In late November of 2011 a buzz started across the Northern and Central United States- Snowy Owls started showing up early and in large numbers. The owls were big news and covered on local news, national news and NPR just to name a few. People everywhere were flocking to see the owls. There have been over 30 reports across Missouri and locally Smithville Lake peaked with 5 owls on December 23. The weekend of January 7th, volunteers set up their scopes at Smithville Lake Eagle Days and in two days over 3000 people viewed these magnificent white birds from the north. Everyone was asking, “why are they here?’

The short answer is, they are here looking for food. Snowy Owls live in the Arctic. On the Arctic tundra, the diet of Snowy Owls primarily consists of lemmings, small rodents indigenous to the area. Snowy Owls will eat around 5 or more lemmings a day - over 1500 a year! Approximately every 3 to 5 years, the lemming population will “crash” to a level where many owls, primarily juveniles and females, are forced south to look for food. Missouri may get an owl or two during these years, but the numbers this year are unprecedented. This southward movement by the owls outside of their normal range is called an ‘irruption.’

Most arrive starving and weary from their journey and many will not make it back home. One owl collected at the downtown airport weighed less than 2lbs. That is less than 50% of their normal body weight. Life here is very different for them than on the tundra. Possibly, the most significant, is traffic. Many Snowy Owls have been victims of collisions.

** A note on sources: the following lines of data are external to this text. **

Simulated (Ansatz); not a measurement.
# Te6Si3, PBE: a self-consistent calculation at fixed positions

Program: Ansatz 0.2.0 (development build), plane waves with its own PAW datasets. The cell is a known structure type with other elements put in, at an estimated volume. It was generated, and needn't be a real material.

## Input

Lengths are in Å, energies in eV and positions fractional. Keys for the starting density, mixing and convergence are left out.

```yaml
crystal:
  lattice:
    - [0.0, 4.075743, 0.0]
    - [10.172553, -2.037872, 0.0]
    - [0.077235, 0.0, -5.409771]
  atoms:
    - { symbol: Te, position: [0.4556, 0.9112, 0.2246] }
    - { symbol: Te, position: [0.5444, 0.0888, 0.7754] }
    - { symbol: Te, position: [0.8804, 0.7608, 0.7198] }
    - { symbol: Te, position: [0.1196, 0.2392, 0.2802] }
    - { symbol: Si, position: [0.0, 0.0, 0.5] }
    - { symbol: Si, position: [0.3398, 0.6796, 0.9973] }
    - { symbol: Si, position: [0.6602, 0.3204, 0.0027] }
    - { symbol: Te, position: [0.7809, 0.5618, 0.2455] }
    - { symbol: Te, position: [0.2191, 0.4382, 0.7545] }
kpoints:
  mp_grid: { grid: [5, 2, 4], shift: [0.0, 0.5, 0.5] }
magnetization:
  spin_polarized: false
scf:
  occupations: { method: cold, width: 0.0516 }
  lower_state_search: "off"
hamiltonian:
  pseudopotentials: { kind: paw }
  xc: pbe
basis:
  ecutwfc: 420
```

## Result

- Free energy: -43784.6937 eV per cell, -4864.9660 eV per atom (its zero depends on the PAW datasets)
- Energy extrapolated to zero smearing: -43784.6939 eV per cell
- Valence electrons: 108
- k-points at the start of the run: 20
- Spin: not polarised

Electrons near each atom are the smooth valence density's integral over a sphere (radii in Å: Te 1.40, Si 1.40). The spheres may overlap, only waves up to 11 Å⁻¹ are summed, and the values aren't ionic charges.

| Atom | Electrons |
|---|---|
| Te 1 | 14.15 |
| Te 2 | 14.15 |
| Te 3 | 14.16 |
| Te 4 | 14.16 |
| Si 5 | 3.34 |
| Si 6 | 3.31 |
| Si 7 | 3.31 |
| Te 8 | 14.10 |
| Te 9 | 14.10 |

If you have the chance to see a Snowy Owl, enjoy it! This is a rare and exciting opportunity to view a beautiful bird from the northernmost areas of the world! Remember though, the owls have seen more Polar Bears than people prior to their irruption south. Make sure you are watching them from a good distance. Anytime someone gets too close (closer than 100-150 feet) they are risking interfering with the owl’s hunting. This can be life or death for these starving animals. Snowy Owls hunt by sitting, often on the ground, and waiting for their prey. They have excellent eyesight and hearing and, unlike other owls, are active during daylight hours. Approaching an owl too closely can stress the bird and cause it to expend energy that may turn the odds of survival against it.